Friday, October 17, 2008

Worry About Being A Adult

Do I worry? Not so much now. There are years between adulthood and myself that I have many other things to worry about--like the present. Getting through school and other stresses that throw themselves up in my face at the last minute. Assignments that seem so monumental now, but are really minuscule in the grand scheme of things. But there are times late at night or times when there is a lull period that my mind wanders to other things that are lodged in my subconscious.
Times when I think about moving out and and paying taxes on my own like my father has done on so many late nights. Times when I find myself thinking about the stress that my parents go through for us; running around and getting to places that we think are no big deal. Times when I realize that one day I won't have my parents to lean on for support and money and clothing, food and shelter. Where I will have to make my own money and find the time to pay my rent or house payments or credit cards. 
Sometimes after I pay heed to all these things, I wonder if going to live in the forest as a hermit would permit less stress. Of course I would have to buy necessities before leaving. Then hunt my own food and find adequate plants to eat so I didn't end up poisoning myself. 
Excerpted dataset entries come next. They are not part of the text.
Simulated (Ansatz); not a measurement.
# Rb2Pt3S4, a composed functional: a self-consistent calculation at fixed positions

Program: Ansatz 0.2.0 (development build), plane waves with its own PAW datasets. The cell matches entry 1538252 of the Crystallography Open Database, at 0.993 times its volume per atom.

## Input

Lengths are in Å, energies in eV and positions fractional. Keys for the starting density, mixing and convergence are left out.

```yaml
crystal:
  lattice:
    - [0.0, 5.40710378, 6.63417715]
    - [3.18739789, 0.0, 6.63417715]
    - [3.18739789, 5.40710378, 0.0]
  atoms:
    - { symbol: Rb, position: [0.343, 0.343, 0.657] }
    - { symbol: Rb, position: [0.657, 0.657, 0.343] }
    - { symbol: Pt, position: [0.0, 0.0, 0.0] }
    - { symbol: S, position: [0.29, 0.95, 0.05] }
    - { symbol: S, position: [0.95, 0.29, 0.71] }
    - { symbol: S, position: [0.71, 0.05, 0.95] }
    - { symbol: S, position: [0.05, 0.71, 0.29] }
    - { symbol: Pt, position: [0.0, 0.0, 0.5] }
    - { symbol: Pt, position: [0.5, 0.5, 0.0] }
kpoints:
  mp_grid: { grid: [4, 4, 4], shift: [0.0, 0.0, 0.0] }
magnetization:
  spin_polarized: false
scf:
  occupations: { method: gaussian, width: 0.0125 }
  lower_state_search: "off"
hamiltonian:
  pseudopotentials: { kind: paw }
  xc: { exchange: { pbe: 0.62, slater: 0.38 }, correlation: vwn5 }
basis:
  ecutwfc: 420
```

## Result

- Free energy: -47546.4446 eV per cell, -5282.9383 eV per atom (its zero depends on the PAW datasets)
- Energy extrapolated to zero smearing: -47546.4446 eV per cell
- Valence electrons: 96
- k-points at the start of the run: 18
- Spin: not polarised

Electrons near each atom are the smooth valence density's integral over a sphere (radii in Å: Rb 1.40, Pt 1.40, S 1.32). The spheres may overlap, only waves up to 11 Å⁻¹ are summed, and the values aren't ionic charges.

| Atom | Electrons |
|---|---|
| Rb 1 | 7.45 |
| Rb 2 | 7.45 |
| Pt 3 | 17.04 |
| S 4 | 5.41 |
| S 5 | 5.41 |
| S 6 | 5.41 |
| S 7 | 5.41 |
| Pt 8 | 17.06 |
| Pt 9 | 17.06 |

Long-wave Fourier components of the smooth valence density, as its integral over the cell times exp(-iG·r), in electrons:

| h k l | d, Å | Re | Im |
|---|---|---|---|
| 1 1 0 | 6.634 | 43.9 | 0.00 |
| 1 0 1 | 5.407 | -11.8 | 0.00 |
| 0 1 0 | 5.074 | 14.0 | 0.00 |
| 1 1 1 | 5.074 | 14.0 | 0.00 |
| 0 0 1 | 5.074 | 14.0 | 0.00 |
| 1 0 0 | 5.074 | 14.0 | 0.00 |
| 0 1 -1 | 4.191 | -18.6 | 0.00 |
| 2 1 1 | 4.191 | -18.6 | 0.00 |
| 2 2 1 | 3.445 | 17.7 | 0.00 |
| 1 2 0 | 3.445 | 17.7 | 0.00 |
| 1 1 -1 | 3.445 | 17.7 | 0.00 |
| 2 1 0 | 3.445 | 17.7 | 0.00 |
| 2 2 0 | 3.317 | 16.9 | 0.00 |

But then again, I wonder how I would keep in touch with my family and friends. Silence would eventually drive even the sanest person crazy.
But for now, I don't have yet to worry about those things. I do have apprehension for the future--who wouldn't?--but I don't let it plague me until I go crazy myself. 
Before that happens though I usually switch off my light and lull myself to sleep with promises of tomorrow, and of the fact that my life has yet to come to that cross-road.